This is a somewhat facetious example since in the event of a fire, worrying about customer orders is not the main priority – but the logic of the example still holds.

In this instance, high availability is of no help. Having an infinite number of chefs in the kitchen or on standby in a restaurant engulfed in flames = no pizzas for customers.

Fault tolerance is also of no help. A backup generator is useless for the appliances it is meant to power if they have been destroyed.

The only way the system (restaurant) can continue to operate is by routing orders to another nearby restaurant unaffected by the fire. Disaster recovery is a proactive plan of action that details how to recover after a disaster has happened.

Bringing it All Together

Now, let's look at a single architecture that is simultaneously highly available, fault tolerant, and has built-in disaster recovery.

https%3A%2F%2Fbucketeer-e05bbc84-baa3-437e-9518-adb32be77984.s3.amazonaws.com%2Fpublic%2Fimages%2F3995b811-f03f-44b5-8118-8f7965e7f09a_893x560
All in one - high availability, fault tolerance, and disaster recovery in a single architecture

The architecture above shows a multi-availability zone (AZ) Relational Database Service (Amazon RDS) deployment. It shows an RDS database with a standby instance in a separate AZ, a single read-only replica, and an S3 bucket used to store backups of the database on a daily basis.

This RDS is a fully managed DB as a service offering from AWS where AWS manages the underlying hardware, software, and application of the DB. You can find more information here on AWS RDS and availability zones.

Now let's dissect how this system would work and how the design ensures it is highly available, fault tolerant and can recover from a disaster.

How High Availability is Achieved

The primary RDS instance in AZ A synchronously replicates its data to the standby instance in AZ B.

With synchronous replication, the primary instance waits until the standby has received the latest write operation before the transaction is recorded as successful. This ensures that both databases have identical information – that is, they are consistent, admittedly at the expense of increased transaction latency.

The primary and standby instances are in an active-passive configuration. Only the primary receives read and write request. The job of the standby is to simply take over as the primary in the event of a failure of the primary instance.

The time it takes to failover from the primary to the standby instance is called the Recovery Time Objective (RTO). The RTO simply describes how long it takes to recover from a failure. In this case, the failover time for RDS in a multi-AZ configuration is currently between 1-2 minutes.

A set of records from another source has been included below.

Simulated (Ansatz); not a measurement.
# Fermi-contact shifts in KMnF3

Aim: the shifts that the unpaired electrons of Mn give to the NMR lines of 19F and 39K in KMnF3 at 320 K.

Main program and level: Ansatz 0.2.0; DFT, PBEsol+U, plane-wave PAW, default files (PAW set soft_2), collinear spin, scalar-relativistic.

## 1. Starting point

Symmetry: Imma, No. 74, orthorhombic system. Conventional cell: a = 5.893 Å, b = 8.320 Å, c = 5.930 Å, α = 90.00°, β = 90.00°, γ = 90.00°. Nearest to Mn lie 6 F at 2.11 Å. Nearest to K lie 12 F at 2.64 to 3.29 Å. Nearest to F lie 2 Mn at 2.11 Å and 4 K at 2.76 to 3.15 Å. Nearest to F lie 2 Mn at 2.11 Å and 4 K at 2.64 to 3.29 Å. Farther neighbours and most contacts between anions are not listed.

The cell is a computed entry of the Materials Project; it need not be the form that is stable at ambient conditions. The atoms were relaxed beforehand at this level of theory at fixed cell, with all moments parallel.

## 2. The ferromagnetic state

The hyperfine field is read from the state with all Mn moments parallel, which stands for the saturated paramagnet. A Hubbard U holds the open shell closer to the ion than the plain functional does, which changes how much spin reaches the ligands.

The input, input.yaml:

The standby instance has one purpose: to increase the availability of the system. If the primary instance fails, or if the entire AZ A goes down, the standby instance in a separate AZ will be promoted to the primary. This failover process takes 1-2 minutes. That is 1-2 minutes of downtime.

Recall that high availability is not about preventing downtime, but simply reducing it. Without a standby instance, there is a high probability that downtime will exceed the 1-2 mins it takes to recover with a standby instance.

Note that the standby instance does not help with fault tolerance, since the failure of the primary will still lead to downtime.

How Fault Tolerance is Achieved

To eliminate downtime, you need a configuration that involves no failover. This is a job for read-only replicas. These are asynchronously replicated copies of the primary instance. Writes are only made to the primary instance. Read replicas are, as the name implies, read only.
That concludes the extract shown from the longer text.